The investigation into the cause of wildfire that devastated Boulder County in Colorado last Thursday has drawn attention to property owned by a Christian sect called the Twelve Tribes. A shed on the group’s property in Boulder, Colo., was reportedly aflame before the wildfire took off.
“The investigation into the cause of the fire is ongoing,” said Boulder County Sheriff Joe Pelle in a press briefing on Monday, Jan. 3. “It’s being supported by experts from the Forest Service, who are experienced and highly talented in investigating major fires in other states. And I don’t have any updates on that investigation right now other than to say it is in full force and full swing.”
When asked if the Twelve Tribes property was part of the investigation, Pelle responded, “It is and it will be and that is widely known and understood. So is the area around it. So we haven’t eliminated or honed in on any one specific thing. It’s an open investigation, we’re going to do it right, it’s going to take some time.” The sheriff noted the investigation will be extended and require patience. “We’re going to take our time and be methodical,” he said, “because the stakes are huge.”
Twelve Tribes Under Scrutiny
The Marshall and Middle Fork fires, some of the most calamitous in Colorado’s history, appear to have started the morning of Thursday, Dec. 30. The wildfire spanned over 6,000 acres and destroyed more than 900 homes. Around 34,000 people had to evacuate the area, and many have not yet been able to return.
Pelle said that teams are assessing the safety of re-entry and that people can check online for regular updates. Authorities are still trying to locate two missing people, which is “very, very difficult work” due to debris, heat, and the need to work by hand with small tools.
While it is not disputed that a fire started on property owned by the Twelve Tribes, it is not clear if that fire was the source of the wildfire or if there were another cause. ChurchLeaders has reached out to the Twelve Tribes for comment and will update this article in the event of a reply.

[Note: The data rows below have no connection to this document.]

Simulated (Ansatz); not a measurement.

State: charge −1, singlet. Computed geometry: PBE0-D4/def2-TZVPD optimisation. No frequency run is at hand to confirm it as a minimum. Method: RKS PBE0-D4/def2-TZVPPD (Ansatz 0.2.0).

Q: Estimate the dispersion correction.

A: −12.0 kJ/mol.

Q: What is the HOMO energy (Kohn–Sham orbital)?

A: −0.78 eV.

The Twelve Tribes movement was founded by Eugene and Marsha Spriggs, who started a Bible study for youth in Chattanooga, Tenn., in 1973. Some attendees lived with the Spriggs, who had a coffee house ministry and also opened a restaurant called The Yellow Deli.
The Spriggs began holding their own services after the church they had been attending, First Presbyterian Church, cancelled services for the Super Bowl. Eugene Spriggs, who had never been ordained, performed baptisms. At the time, they called their ministry Vine Community Church. Members began to face opposition from their community during the latter half of the 1970s, with some labeling the group a cult.